How are ports and URI schemes handled by a tcp/ip server?

1

I am working with the lwip tcp/ip stack on an embedded device, and I'm trying to understand how it all works. I've been looking through the documentation and code, but I'm confused by how ports and URI schemes are handled by the tcp/ip stack.

The first confusing thing is that they both seem to define a protocol. Is this redundant?

For lwip, to set up a tcp connection, one creates a "Protocol Control Block" (PCB). This is defined by the local IP address and a port. That seems to make sense - this PCB listens on the specified port. How does the URI scheme play into this then? Does this PCB receive any uri scheme? I also don't see the URI scheme being passed to the callback function for receiving packets.

How does this work if I want to change protocols - for example upgrade an HTTP connection into a Websocket connection? If the intial handshake is done over HTTP: port 80, then how are further communications done over WS: port X?

As an example, here is the function signature for binding a PCB in lwip (in C code):

tcp_bind(struct tcp_pcb *pcb, struct ip_addr *ipaddr, u16_t port)

This binds the PCB to an IP address and port number. However, the URI scheme is not specified. Therefore, I would assume the PCB is agnostic to the URI scheme. If we look at the callback prototype for receiving packets:

err_t (* accept)(void *arg, struct tcp_pcb *newpcb, err_t err)

Again, the URI scheme does not appear. I also have source code for an implementation of an HTTP server using lwip. Nowhere does the URI scheme appear. So then how are different URI schemes handled by the IP stack? I cannot find where it is even passed as an argument into callbacks for handling IP traffic. I think I must be missing something fundamental then.

Any help is appreciated!

mhe

Posted 2014-04-23T02:59:05.583

Reputation: 13

Answers

0

TCP is a generic stream protocol for in-order reliable data delivery between two endpoints in an IP network like the Internet.

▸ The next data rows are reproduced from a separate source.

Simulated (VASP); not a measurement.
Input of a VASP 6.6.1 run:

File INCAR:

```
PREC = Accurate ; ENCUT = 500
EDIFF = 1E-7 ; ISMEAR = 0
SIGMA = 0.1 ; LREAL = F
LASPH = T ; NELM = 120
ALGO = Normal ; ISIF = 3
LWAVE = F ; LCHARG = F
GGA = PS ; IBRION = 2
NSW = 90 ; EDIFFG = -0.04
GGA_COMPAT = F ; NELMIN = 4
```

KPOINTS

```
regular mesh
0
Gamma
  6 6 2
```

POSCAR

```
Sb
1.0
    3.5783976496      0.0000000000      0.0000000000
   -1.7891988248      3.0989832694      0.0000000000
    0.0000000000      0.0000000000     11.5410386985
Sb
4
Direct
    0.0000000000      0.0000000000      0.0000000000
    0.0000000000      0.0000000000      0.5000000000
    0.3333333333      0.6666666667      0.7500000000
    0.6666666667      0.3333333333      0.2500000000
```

HTTP is a protocol that runs on top of TCP. Other protocols that use TCP are FTP, SSH, SSL etc.

The functions you described are for handling TCP connections in general.

You should read http://www.w3.org/Protocols/rfc2616/rfc2616.html to learn the HTTP protocol.

A short overview how a HTTP request is made. This example is based on HTTP 1.0, since it is simpler.

When you tell a browser to connect to http://superuser.com, this is what happens in the background:

  1. Browser makes a DNS lookup for superuser.com to find out the IP address for the service.
  2. Browser opens a TCP connection to the server for superuser.com
  3. Browser sends GET / HTTP request to the server.
  4. The server sends back the file corresponding to the / location.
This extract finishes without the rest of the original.